DUBAI: Saudi Arabia’s Crown Prince Mohammed bin Salman said in remarks published on Sunday that the kingdom will not hesitate to confront Iranian threats to its security. He joined the US in accusing its bitter rival Iran of being behind the attacks on two oil tankers travelling near the Strait of Hormuz, a vital trade route for Arabian energy exports to Asia.

Tensions in the Gulf have escalated since the US sent an aircraft carrier strike group and other military assets to the region in what it says is defensive posturing against alleged Iranian threats. The crisis takes root in the Trump administration’s decision to re-impose punishing economic sanctions on Tehran and its oil exports, after unilaterally withdrawing the US from the 2015 nuclear deal between Iran and world powers.

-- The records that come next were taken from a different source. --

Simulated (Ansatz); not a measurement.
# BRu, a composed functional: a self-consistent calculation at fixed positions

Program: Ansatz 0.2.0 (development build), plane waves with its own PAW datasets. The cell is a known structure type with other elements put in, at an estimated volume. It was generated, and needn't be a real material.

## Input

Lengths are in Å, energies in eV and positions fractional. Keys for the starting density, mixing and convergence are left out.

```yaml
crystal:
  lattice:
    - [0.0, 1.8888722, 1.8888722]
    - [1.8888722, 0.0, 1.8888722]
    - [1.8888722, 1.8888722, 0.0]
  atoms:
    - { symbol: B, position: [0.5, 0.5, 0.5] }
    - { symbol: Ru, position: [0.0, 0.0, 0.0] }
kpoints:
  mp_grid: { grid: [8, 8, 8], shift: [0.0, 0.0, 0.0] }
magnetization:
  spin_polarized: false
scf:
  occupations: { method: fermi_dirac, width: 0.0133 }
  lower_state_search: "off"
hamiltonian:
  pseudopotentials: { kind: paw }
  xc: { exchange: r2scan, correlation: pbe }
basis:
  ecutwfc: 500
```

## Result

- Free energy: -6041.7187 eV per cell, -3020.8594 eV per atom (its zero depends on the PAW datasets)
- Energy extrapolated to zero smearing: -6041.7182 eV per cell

The US alleges Iran used limpet mines to target the tankers on Thursday, pointing to black-and-white footage it captured that American officials describe as an Iranian Revolu­tionary Guard vessel removing an unexploded mine from the Japanese-operated tanker Kokuka Courageous.

The Japanese tanker’s crew members appeared to contradict the assertion that mines were used. They described “flying objects” as having targeted the vessel.

In his first public comments regarding the attacks, the powerful Saudi prince, who is also defence minister and oversees all major levers of power in the country, said the incident “confirms the importance of our demands of the international community to take a decisive stance” against Iran’s behaviour.

“The kingdom does not seek war in the region,” the prince said, speaking with the Arabic-language newspaper Asharq al-Awsat. “But we will not hesitate to deal with any threat to our people, sovereignty and vital interests.” The prince claimed Iran had planned the attack’s timing to undercut the Japanese prime minister’s diplomatic efforts, during his visit to Tehran last week, to reduce regional tensions.

He did not offer any evidence to back up the allegation.

“The problem is in Tehran and not anywhere else,” he added. “Iran is always the party that’s escalating in the region, carrying out terrorist attacks and criminal attacks either directly or through its militias.” Prince Mohammed touted US-Saudi relations as “essential to achieving regional security and stability.”

Speaking on “Fox News Sunday,” Secretary of State Mike Pompeo reiterated the US official position. He claimed that intelligence officials have “lots of data, lots of evidence” tying Iran to the attacks, though he did not provide any specifics. He called the alleged shipping attacks “an international challenge, important to the entire globe.” He said Trump was following an “economic pressure campaign” against Iran but “we do not want war.” He added that the “unambiguous” object of US actions was that Iran would not get nuclear weapons.

Iran rejects accusations it was responsible for Thursday’s attacks, saying it stands ready to play an active and constructive role in ensuring the security of maritime passages. It said the massive US military presence in the region and US sanctions are the main sources of insecurity and instability in the Persian Gulf.

Thursday’s incidents forced the evacuation of all 44 sailors aboard the two vessels. On Saturday, journalists saw the crew members of the Norw­egian-owned oil tanker MT Front Altair arrive at Dubai International Airport, after spending two days in Iran.

The Front Altair, which caught fire after the apparent attack, limped into anchorage on Sunday off the eastern coast of the United Arab Emirates, near the port city of Khorfakkan.